Documentary revealing media censorship during 2 previous governments due on Friday
By Kim Se-jeong
A documentary revealing the censorship of public broadcasting companies by former Presidents Lee Myung-bak and Park Geun-hye is finally to be screened, Friday, after public broadcaster MBC tried to block it.
On Monday, a court in Seoul ruled against a request by five former and incumbent high-profile MBC executives, including former CEO Kim Jae-chul, that “Accomplices” should be banned. The five said the way the work portrayed them was derogatory and sued the production team, News Tapa, for defamation.
But the judge stated in his ruling: “What the documentary did was raise questions and criticisms about the plaintiffs. It’s different from defamation. Also, the plaintiffs had the chance to make their case against the work, but they chose not to do so and only sued the production company.”

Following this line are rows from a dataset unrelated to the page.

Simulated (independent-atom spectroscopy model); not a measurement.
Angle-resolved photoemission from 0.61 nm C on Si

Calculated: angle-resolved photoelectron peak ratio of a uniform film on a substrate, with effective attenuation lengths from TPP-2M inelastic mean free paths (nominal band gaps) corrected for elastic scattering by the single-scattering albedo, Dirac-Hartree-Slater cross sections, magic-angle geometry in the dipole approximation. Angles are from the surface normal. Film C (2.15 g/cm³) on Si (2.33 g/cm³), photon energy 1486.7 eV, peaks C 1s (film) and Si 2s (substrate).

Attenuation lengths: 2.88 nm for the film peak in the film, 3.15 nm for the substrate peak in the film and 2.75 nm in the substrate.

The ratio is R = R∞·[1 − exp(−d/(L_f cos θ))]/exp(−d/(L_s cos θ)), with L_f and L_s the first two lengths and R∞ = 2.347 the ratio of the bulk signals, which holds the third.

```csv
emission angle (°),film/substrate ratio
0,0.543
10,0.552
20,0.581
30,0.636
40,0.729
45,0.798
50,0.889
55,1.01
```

In the documentary, MBC’s former CEO Kim was criticized for failing to live up to the expectations of the people as head of a public TV outlet, instead serving the interest of the two former presidents as a tool to manipulate public opinion. The documentary has a scene where the former MBC CEO refuses to give an interview to the documentary production team, which Kim complained portrayed him as a fugitive.
The judge also said, “The plaintiffs, as leaders of the public broadcasting company, are not private persons. Their actions and whereabouts are the subject of public interest and there is nothing wrong with the way the documentary team filmed them.”
Media censorship was common under the two previous conservative presidents. A case in point was KBS which was pressured by Cheong Wa Dae after the ferry Sewol disaster on April 16, 2014, to give less priority to the coverage of the incident which took more than 300 lives.
News Tapa is led by fired former MBC producer Choi Seung-ho. He’s also known for his previous work, “Confession,” another documentary telling the accounts of North Koreans and South Koreans falsely prosecuted for being North Korean spies or North Korean supporters in plots by the National Intelligence Service.
Almost 200 theaters across the country will screen the documentary.